The following facilities are available:
Industrial nozzle characterization facility
Estimated cost: 20.000 €
Location: LIFTEC Laboratory in F2 land plot
This is facility designed to study twin-fluid nozzles with a flow rate range typical of industrial applications, for example a power plant. It comprises a compressed air line supplied by a 22 kW multistage Ingersoll-Rand SSR-ML 22 compressor capable of supplying a maximum flow rate of Nm3/h at a maximum pressure of 7 bar. The line includes a pressure regulator and two rotameters in parallel to regulate a flow rate up to 90 Nm3/h. The water line counts also with a rotameter and can supply a maximum flow rate of 18 l/min at a maximum pressure of 10 bar. The atomized liquid is collected in a drainage hood which is also connected to an extraction fan to avoid recirculation. The facility can also operate in closed-loop mode.
The facility configuration enables the possibility to displace the nozzles in three perpendicular directions and to change the inclination angle.
As a particular characteristic, the facility incorporates two fixed supports to install the emission and detection units of a laser diffractometer to measure droplet size distributions in a quasi-real time. This facility allows for a quick and complete spray characterization applying flow visualization, measurement of droplets size distribution with the laser diffractometer, spray angle determination with temporally averaged images and spatial distribution with a mechanical patternator. If needed, droplet velocity can also be measured with PDA or PIV. All these measurements can be obtained for specific and controlled operating conditions.

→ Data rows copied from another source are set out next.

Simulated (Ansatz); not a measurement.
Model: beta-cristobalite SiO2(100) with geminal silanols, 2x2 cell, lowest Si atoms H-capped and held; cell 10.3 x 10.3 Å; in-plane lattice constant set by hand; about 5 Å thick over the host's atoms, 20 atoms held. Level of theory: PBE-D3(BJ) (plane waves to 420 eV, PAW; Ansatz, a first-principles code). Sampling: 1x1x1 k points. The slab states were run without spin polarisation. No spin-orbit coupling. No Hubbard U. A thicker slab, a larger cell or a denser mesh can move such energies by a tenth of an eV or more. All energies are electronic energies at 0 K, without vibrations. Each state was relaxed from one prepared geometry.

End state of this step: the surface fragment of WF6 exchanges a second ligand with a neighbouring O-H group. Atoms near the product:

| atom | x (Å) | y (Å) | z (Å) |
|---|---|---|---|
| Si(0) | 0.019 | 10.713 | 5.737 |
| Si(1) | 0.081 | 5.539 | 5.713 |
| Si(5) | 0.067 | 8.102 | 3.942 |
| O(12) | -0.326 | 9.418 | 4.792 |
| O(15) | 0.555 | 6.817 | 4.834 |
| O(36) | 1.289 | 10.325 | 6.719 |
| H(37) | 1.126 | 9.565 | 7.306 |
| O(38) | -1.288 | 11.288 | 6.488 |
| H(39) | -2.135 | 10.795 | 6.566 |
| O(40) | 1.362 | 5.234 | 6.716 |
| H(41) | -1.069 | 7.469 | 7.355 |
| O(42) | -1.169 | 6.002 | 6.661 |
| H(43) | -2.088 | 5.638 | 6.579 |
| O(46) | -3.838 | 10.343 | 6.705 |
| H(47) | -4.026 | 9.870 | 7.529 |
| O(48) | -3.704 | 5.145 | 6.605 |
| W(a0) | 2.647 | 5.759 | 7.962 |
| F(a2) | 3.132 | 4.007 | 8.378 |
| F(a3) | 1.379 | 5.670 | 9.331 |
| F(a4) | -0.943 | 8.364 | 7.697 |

Vetical wind tunnel/atomization facility
Estimated cost: 40.000 €
Location: LIFTEC Laboratory in F2 land plot
This is a highly versatile facility. It consist of a vertical wind tunnel, with a 50 cm diameter cylindrical section that connects to a contraction that ends in a standard 20.5 cm inner diameter flange. The air flow is conditioned by a wire mesh and two honeycomb panels placed inside the cylindrical section. Air is supplied by a 5.5 kW AA 70 T2 7.5 Casals medium pressure blower fan, connected to a frequency regulator that accurately controls the flow rate. The fan exit is connected to the upper part of the tunnel with a flexible duct to avoid vibrations. The facility also includes a water line regulated with a rotameter that can supply a maximum flow rate of 650 l/h. water. The liquid is collected in a drainage hood which is also connected to an extraction fan to avoid recirculation. The facility can be operated in closed-loop mode. The wind tunnel can be moved up and down, and the whole facility can also be displaced laterally
Different assemblies can be attached to the flange at the tunnel exit. For example, an atomizing head to generate a thin liquid sheet (0.4 mm) surrounded by air parallel coflows. This head has been intensively used to study the basic atomization mechanisms in air-assisted break up of liquid sheets. This is the case on aircraft turbine injectors. These studies have been performed applying optical techniques such as planar laser-induced fluorescence (PLIF), particle image velocimetry (PIV) or high speed video recording. A TSI T3DLE three-axis motorized translation stage with a displacement of 1000 mm per axis, a precision of 430 m and a unidirectional repeatability of 10 µm can be adapted to the facility.
Cavitation loop
Estimated cost: 8.000 €
Location: LIFTEC Laboratory in F2 land plot
This facility has been designed to study hydrodynamic cavitation generated in a convergent-divergent nozzle, in controlled conditions, to analyze its possibilities to be used as mechanism to induce chemical reactions.
When surrounding pressure increases, implosion of the cavitation bubbles generates inside them temperatures and pressures of thousands of degrees and bars during a very short time. They behave then as micro-reactors that can decompose the molecules trapped inside. These processes could be used, for example to depurate waste waters, eliminating organic compounds.
Moving grid tank
Estimated cost: 7.000 €
Location: LIFTEC Laboratory in F2 land plot
This facility was designed to generate nearly homogeneous and isotropic turbulence. Perfectly homogeneous and isotropic turbulence is an ideal case that has been extensively studied theoretically and numerically. To validate theoretical models and computational codes, experimental measurements are required in conditions as close as possible to the ideal ones. The most common way to generate quasi-homogeneous isotropic turbulence is attaching a fixed grid at the exit of a wind tunnel or liquid cannel. An alternative and much more compact way consists in installing a fixed tank with a moving grid inside it.
This facility counts with a vertical moving grid that oscilates sideways with adjustable speed and stroke. The grid is formed by hollow 0.5 cm diameter tubes with holes in the mesh nodes through which a tracer can be injected to study turbulent mixing applying, for example, planar laser induced fluorescence.